Saturday, June 20, 2015

Peter Nadas. Parallel Stories.


It is impossible to talk about this novel without talking about its length: 1133 small-type, large-format pages.  Parallel Stories is huge: in length, scope, and ambition.  It includes many (sometimes very, sometimes barely) linked stories that are located in Hungary and that range from the 1930s up to 1989.  This means it includes the lead up to World War II; the Holocaust; the years under Communism, including the 1956 revolution; and the fall of Communism in Europe. It took 18 years to write. I began this book when I was in Budapest and finished it here at the lake.  (I took breaks from it every now and again.). Published in Hungarian in 2005 and translated into English in 2011, it is considered one of the greatest Hungarian novels of the 21st century.  Peter Nadas's (b. 1944) earlier novel, A Book of Memories, was described by Susan Sontag as "the greatest book written in our time, and one of the great books of the century."

Parallel Stories offers a network of stories, spread over fifty-plus years.  These stories are connected in that various characters, or their relatives, appear and reappear, as the novel proceeds.  The stories are not told in chronological order, but skip backwards and forwards in time.  The novel thus demands of its readers a particular kind of attention.  As she proceeds through these somehow-linked stories, the reader must remember and construct connections and must work to understand the ways in which these stories are parallel (or perhaps not).

The subject of these stories is the history of Hungary in the 20th century as played out on the human body. It is one of the most visceral books I have ever read.  It lays out the full range of bodily actions--including sexual intercourse, masturbation, hunger, eating, digestion, urination.  There is a particular focus on the penis.  These bodily actions not only take place in but somehow anchor the horrors of Hungarian life under the Arrow Cross, Nazis, and Communists.

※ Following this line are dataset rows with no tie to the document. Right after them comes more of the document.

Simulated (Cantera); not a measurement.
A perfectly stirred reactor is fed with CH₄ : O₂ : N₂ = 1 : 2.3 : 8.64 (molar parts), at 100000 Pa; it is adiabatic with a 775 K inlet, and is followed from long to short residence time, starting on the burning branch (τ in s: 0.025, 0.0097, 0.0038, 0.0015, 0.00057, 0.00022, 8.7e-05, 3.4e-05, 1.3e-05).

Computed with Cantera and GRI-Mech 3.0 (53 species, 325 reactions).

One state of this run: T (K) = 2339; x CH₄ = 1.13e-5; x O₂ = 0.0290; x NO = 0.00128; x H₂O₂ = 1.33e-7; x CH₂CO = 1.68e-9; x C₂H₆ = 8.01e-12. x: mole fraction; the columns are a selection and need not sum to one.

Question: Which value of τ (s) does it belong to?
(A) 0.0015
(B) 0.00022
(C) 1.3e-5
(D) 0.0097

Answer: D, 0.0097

Reading Parallel Stories was a monumental task.  All the chapters are focalized through particular characters, but some are structured as fairly traditional narratives, and others more as stream of consciousness.  It was a strenuous experience but, in my view, worth it.  Constructing in my mind this complex and allusive narrative was a little like constructing an understanding of Budapest.  Finding connections and tracing genealogies and friendships in the book resembled finding patterns and tracing the histories of buildings and sections of the city.  In both cases, I was not just  a spectator but an active participant in building an understanding of something that is simultaneously vital and decaying, public and private, physical and symbolic.